President Barack Obama has spoken about the death of 18-year-old Michael Brown in Ferguson, Missouri, according to an ABC News report on Tuesday. The president said that the police shooting death of the unarmed Missouri teen was heartbreaking. Additionally, Obama has urged the many persons who are upset with the police incident to stay calm. Following the incident which occurred on Saturday, citizens have taken to rioting and looting along with their protests.

President Barack Obama speaks about Iraq on August 11, 2014
Photo by Pool/Getty Images

Michael Brown was an African American who was shot a number of times on Saturday in Ferguson by a police officer even though he was unarmed. He died from the gunshots. Since Saturday’s occurrence, many of the citizens of the community have been engaged in a tense standoff with the police. Looting, in particular, was rampant in the aftermath of the deadly event.

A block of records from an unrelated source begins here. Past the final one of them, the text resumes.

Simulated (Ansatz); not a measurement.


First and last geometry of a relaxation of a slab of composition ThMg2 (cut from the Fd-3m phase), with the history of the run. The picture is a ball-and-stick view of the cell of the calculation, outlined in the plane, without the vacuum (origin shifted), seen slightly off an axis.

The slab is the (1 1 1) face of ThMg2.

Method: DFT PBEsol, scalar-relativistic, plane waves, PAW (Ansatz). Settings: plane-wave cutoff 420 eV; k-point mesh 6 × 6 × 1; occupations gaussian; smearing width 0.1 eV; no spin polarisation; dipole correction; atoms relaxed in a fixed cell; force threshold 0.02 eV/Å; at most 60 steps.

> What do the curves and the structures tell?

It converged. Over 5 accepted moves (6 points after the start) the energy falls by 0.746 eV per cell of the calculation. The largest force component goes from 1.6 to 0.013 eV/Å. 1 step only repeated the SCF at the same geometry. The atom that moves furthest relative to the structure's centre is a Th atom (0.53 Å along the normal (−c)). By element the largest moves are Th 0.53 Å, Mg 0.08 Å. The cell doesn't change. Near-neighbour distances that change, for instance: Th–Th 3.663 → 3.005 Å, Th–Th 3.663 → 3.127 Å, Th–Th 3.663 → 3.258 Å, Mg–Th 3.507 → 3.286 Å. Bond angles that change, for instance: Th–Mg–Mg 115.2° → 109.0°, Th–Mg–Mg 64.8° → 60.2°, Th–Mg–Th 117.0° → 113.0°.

Obama said that the death of Brown is heartbreaking and that he and the First Lady send their deepest condolences to the deceased young man’s family and his community at this very difficult time. The president continued by saying that he knows the events of the past few days have prompted strong passions, but as details unfold, he urges everyone in Ferguson and across the country to remember this young man through reflection and understanding. He said that we should comfort each other and talk with one another in a way that heals – not in a way that wounds. “Along with our prayers, that’s what Michael and his family, and our broader American community, deserve,” he said.

Part of the discontent with the community and supporters of Brown is that they doubt the sincerity of a promised FBI investigation into the shooting. Therefore, the president emphasized that Eric Holder, the nation’s Attorney General, and the Department of Justice will be investigating the shooting alongside local police authorities in St. Louis County. According to KMOV-TV in St. Louis, the St. Louis County NAACP has already begun its own investigation as well.

Since there have been death threats made against the officer involved in the shooting, Ferguson Police Chief Tom Jackson is not identifying the officer to the general public due to safety concerns. Brown’s father wants the officer’s name released. The father said, “This person’s got to pay for this.” The father has received support for his plea from the likes of the Rev. Al Sharpton and Benjamin Crump, the Brown family’s attorney. Following two nights of discontent in Ferguson, the Browns and civil rights leaders have urged supporters to remain calm without any display of violence – as did President Obama.